The power of the correction, or why Jonathan Chait’s “point” doesn’t “stand”

Jonathan Chait is mad at Harper’s because the Putin-loving (?) lefties over there aren’t making any damn sense:

Bromwich explains that the campaign to defame Putin reached its nadir when Obama’s minions descended upon Putin’s own country to arm his enemies with cookies:

When Nuland appeared in Kiev to hand out cookies to the anti-Russian protesters, it was as if a Russian operative had arrived to cheer a mass of anti-American protesters in Baja California.

Right, it’s exactly as if Russian operatives had come to greet anti-American protesters in California. Except there aren’t anti-American protesters in California, largely because California is part of the United States of America. Kiev, on the other hand, is not part of Russia. It is part of Ukraine, which is a sovereign state.

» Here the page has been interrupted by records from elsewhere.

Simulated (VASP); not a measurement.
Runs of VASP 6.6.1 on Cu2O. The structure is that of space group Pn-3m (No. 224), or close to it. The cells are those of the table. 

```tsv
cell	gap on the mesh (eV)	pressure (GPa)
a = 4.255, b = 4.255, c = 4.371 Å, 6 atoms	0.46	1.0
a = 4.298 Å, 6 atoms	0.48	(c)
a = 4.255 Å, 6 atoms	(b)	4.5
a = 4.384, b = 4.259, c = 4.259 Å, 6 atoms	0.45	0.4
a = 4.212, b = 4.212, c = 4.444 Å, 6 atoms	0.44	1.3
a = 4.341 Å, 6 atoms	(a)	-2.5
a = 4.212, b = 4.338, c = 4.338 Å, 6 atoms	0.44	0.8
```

It’s possible you’ve already spotted where Chait would later have to correct himself, but if not, here’s his correction:

*Update: I completely skipped over the “Baja” part of the sentence, which obviously changes the meaning, since Baja is part of Mexico, not the United States. Still, the point stands that there are not anti-American protests in Baja because the U.S. is not threatening to invade and annex it, whereas Russia is threatening to invade and annex more of Ukraine. Apologies for the hasty error.

Oops. This is kind of a big “hasty error,” no? The whole thrust of Chait’s heavy snarking up there was that “LOL, California is part of the US, moran!” when, in fact, the article he’s trying to snark wasn’t talking about “California,” but about “Baja California,” which is, you know, not part of the US. I’m not sure a defiant “the point stands” was the best way to approach things here.

The thing is that Chait is technically correct in one respect, that there are no major anti-American protests currently going on in Baja California (and kudos to him for getting that one narrow point right), but the whole thing has been totally lost in the online chortling over his inexplicable “Baja” gaffe. Lesson: be more careful before you go full snark on somebody else’s supposed errors!

On the other hand, though, Chait is also kind of full of crap, for a couple of reasons. First, at the time when Victoria Nuland showed up with boxes of Chips Ahoy for the crowds in Kiev, Ukraine was in the midst of the Euromaidan uprising, and Russia was not “threatening to invade and annex more of Ukraine.” The threats (and the eventual annexation of Crimea) didn’t come until after Euromaidan had overthrown President Viktor Yanukovych and replaced him with a government led by Victoria Nuland’s close neoliberal pal Arseniy Yatseniuk. Second, if we’re talking hypothetically, as Harper’s writer David Bromwich clearly seems to have been doing, then I think it’s fair to say that we’d be pretty put-out if a Russian official showed up at an anti-American protest in Baja California and handed out cookies to the protesters, don’t you? That seems a wee bit unnecessarily provocative to me.

Now, for all I know the rest of Bromwich’s piece is a laughably dumb apologia in defense of Vladimir Putin or something (though the piece is on Obama’s legacy, so I don’t see how that could be possible). Harper’s makes you pay for their stuff, and I’m not particularly interested in shelling out money I don’t have just to see where this one piece goes. What I do know, though, is that Chait’s attempt to point and laugh at Bromwich on this particular point has been pretty hilariously misguided.